Haworth is a rural village on a steep hill, surrounded by fields of heather and a bitter breeze. The parsonage, where the Brontë sisters grew up and lived, is easily the biggest building there. It sits by tall trees and crooked gravestones, and is filled with remnants of the family’s lives; it does feel like they’ve just popped out for a walk on the moor.

The shops along Main Street are still inhibited with the spirit of the 1800s, like it’s frozen in time.



The parsonage is a wonderful tribute to the family that made this region famous with their artistic flair: not just Charlotte, Emily and Anne, but also their brother Branwell, whose paintings hang throughout the house, and the parents who encouraged their children’s creativity and literacy.


Charlotte, the eldest after the tragic deaths of her older sisters Maria and Elizabeth from TB, has had perhaps the most lasting impact on her former home. It’s the portrait of her that hangs on the living room wall, it’s her cramped writing telling the stories of the fantastical worlds of Angria and Gondal in the children’s playroom, and it’s her beautiful wedding bonnet hanging in her bedroom (unfortunately no photographs were allowed inside).
Under the pseudonyms of Currer, Ellis and Acton Bell, the three sisters made their names. But tragedy always hung over the family.
The four siblings all died before they were 40. Charlotte was the only one who married and lived to see her literary success.
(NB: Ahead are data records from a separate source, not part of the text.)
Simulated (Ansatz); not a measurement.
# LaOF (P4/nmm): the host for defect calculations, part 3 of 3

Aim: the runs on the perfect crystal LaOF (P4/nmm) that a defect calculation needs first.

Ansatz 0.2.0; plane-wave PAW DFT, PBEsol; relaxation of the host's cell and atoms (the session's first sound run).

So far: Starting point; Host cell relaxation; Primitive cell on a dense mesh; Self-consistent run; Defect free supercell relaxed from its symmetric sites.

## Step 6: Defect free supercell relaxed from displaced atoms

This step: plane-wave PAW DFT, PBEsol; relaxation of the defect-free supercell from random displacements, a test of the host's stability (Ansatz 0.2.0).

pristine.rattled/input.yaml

The strong bond between the sisters is clear, and still lives, through the celebration of their novels – and, indeed, poetry – at the parsonage.
The inspiration behind Charlotte’s Jane Eyre and Villette, Emily’s Wuthering Heights, and Anne’s The Tenant of Wildfell Hall is showcased with wonderful illustrations and momentos from the girls’ infancy and adolescence, like pictures of the schools they attended and worked in, and a cup enscribed with the name of Emily Jane Brontë on the occasion of her baptism.

The landscape is most striking: the confined village set against the backdrop of open fields and freedom, a world of endless possibilities.

Shaped as these women were by the raw elements of nature, and brought up in that small village, their wild imaginations become ever more astounding.
They are all honoured as powerful writers not just of their era, but of eternity.